Artist Linda Rossi is known for haunting multi-installations that combine digital and straight photography, film, video, sculpture and text to reveal the poetic intersections of art, history and science. Her signature work is layered, rich in symbols and associations, always making evident the extensive research of her subject matter. Over the past decade Rossi has explored compelling themes of exile, producing three major bodies of work: “Siberian Elegy,” (exile of the poet/artist); “Print Series,” (exile of women in Tehran from knowledge or education); and “Sound Suspended,” (exile of nature from civilization). She has exhibited her work regionally and internationally, and has traveled extensively for her projects in Africa, Russia, Western and Eastern Europe, and South America.
In “Siberian Elegy” Rossi illuminates Stalin’s Reign of Terror and the oppression of the poet’s voice through an installation of photographs, video, mixed media work, sculpture and poetic texts focusing especially on the life and exile of Jewish poet, Osip Mandelshtam. Mandelshtam’s wife, Nadezhda, saved her husbands poems by hiding them in the burrowed out handles of her pots and pans, sewing them into pillow cases and memorizing thousands of words for decades following her husband’s disappearance.
Rossi mediates our experience in this exhibition through a diverse assortment of works, using words hidden in domestic items on the stove as a central metaphor. She presents a video montage about the poet’s lives and the surrounding landscape inside an oven placed at the head of a table setting, acknowledging the spirit that persists even during genocide. She notes that prisoners in the camps wrote extensively about nature – wildlife surrounding the camps represented dreaming, a longing for wildness, or an uncontrolled vision existing beyond darkness. Rossi’s inclusion of images and footage depicting wild spaces and non-human species into Siberian Elegy tempers its despair with the truth of nature’s unity – a truth that remains no matter the challenge.

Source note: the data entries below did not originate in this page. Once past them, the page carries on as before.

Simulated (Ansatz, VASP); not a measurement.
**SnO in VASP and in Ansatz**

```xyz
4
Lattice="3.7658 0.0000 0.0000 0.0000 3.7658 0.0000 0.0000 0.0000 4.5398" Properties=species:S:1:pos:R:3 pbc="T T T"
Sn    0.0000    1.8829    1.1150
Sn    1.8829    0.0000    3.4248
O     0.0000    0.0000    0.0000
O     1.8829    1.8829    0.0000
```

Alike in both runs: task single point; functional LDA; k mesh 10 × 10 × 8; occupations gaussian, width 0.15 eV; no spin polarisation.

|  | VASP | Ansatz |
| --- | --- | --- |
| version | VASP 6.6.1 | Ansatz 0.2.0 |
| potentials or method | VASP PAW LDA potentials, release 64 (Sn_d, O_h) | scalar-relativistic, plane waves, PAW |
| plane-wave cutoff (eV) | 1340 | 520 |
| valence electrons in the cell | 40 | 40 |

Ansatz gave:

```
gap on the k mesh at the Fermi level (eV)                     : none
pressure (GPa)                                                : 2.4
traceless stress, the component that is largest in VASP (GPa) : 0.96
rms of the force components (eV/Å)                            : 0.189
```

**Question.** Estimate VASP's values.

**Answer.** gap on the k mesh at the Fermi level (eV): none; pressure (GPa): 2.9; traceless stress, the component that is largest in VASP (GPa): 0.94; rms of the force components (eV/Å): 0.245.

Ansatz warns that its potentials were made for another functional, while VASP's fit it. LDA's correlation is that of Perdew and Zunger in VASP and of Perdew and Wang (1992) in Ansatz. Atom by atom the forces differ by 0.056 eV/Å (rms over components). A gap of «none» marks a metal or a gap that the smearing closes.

Her didactic text, reference to museum display, and sculptural objects allude to the Russian Art influence of Social Realism dictated by the government during Stalin’s Reign, a time when domestic items such as wallpaper, textiles and dishes were infused with propaganda to influence the proletariat. Rossi always seeks to engender a civic response to her work. “Siberian Elegy” is a powerful testimonial about the enduring spirit of the Jewish experience and a time when artists risked their lives for their freedom and their art. Rossi demonstrates art’s greatest power –to reconnect what has been severed and align the meaning, truth, and spirit of human experience across time and culture.